When we came home, we just needed to carry all our stuff for camping into the “garage”. During the past 2-3 years we had bought nearly all we thought we could need for a great campervan life. In the very beginning, we were determined to get a caravan, but as time passed by (and it took a while before our summerhouse in Denmark was sold), we realized a motorhome was much, much better for what we expected would fit our ideas of camping. Most of the things we acquired during this period, to be used in a caravan, could also be used in our motorhome. Then we drove to our parking place.

The day after, we spent the whole day unpacking, arranging everything in the kitchen, making the beds, sorting technical stuff in boxes in the garage, mounting propane gas cylinders (for the fridge and refrigerator, and for heating as well as hot water), making sure the external outlet for the BBQ gas was working, checking the WiFi connection, TV signal…. All was good, as expected, but still 😊

Then, this Easter, we went for our first trip. We just needed to pack a few items like clothes, some food, and drinks. On the way to our destination, we made a stop by a vehicle weigh station, just to check – all was good.

At our destination, we still needed to fill up our fresh water tank. This was where 2 of 3 challenges hit us. When filling the tank, the water was running out under the motorhome. Why? Well, it turned out that the drain valve was set to open instead of closed 😊So far so good.
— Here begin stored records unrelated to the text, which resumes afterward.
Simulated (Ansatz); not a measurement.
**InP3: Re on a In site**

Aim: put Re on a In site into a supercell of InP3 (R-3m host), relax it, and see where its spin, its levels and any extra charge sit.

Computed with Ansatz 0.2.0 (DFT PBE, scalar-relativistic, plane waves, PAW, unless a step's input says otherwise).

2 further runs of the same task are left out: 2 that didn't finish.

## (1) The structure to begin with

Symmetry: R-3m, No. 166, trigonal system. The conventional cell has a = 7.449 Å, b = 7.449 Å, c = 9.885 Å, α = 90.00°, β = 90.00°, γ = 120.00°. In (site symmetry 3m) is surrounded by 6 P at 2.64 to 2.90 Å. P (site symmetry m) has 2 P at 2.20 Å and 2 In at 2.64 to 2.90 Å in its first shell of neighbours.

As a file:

The valve, as marked with the arrow, was supposed to be turned completely clockwise, to make sure the water stays in the tank. When turned anti-clockwise, it will empty the tank to a level of about 20 liters. (And if turning over the first stop, even empty the tank completely, if the motorhome is parked in level).

But that wasn’t enough. Water was also running out under the opposite side – the frost control valve for the heating system was in the wrong position, so it drained itself. Closed the valve, all was ok, finally. By the way, our water hose was too short, and I didn’t bother starting the motorhome again, so I had to walk a number of times with the water can, to fill in freshwater 😊.

The arrows mark two things on the frost control switch. The upper is showing the position of the switch to let water through from the heating appliance from Truma. The lower arrow shows the position of the switch in normal operation. If the temperature has been below 3 to 4 degrees Celcius, and the heating was not on, the button will spring out and water in the heating device will be emptied to avoid frost damages in the equipment.

The last little issue was a beginner’s fail by placing stuff in the drawers. A handle from a frying pan had turned during driving, so the drawer couldn’t open. With help from a torch and a long palette knife, the panhandle was turned and the drawer could be opened. During this operation, one of Lene’s fingers was squeezed into the drawer ☹.

So far so good. And everything else works very well. The 2 x 110-watt solar panels are doing a good job, so the 100AH lithium battery is almost always on more than 90 % capacity. And the new Cadac quick release connector for the external gas outlet fits perfectly, so we are prepared for barbecuing without having to bring an additional gas cylinder.

Lene had prepared a delicious chili con carne at home, so the first dinner was easy. And we were placed on a great spot on the campsite, with a wonderful view of Lake Thun. So much, from our first days as campers – we think we like it.

All in all, minor problems, and with a solution for each of them, it was just lessons learned. Now we can focus on other interesting things and even read some of the user guides (perhaps) and learn a lot more about our wonderful new Hymer motorhome. There are so many interesting details.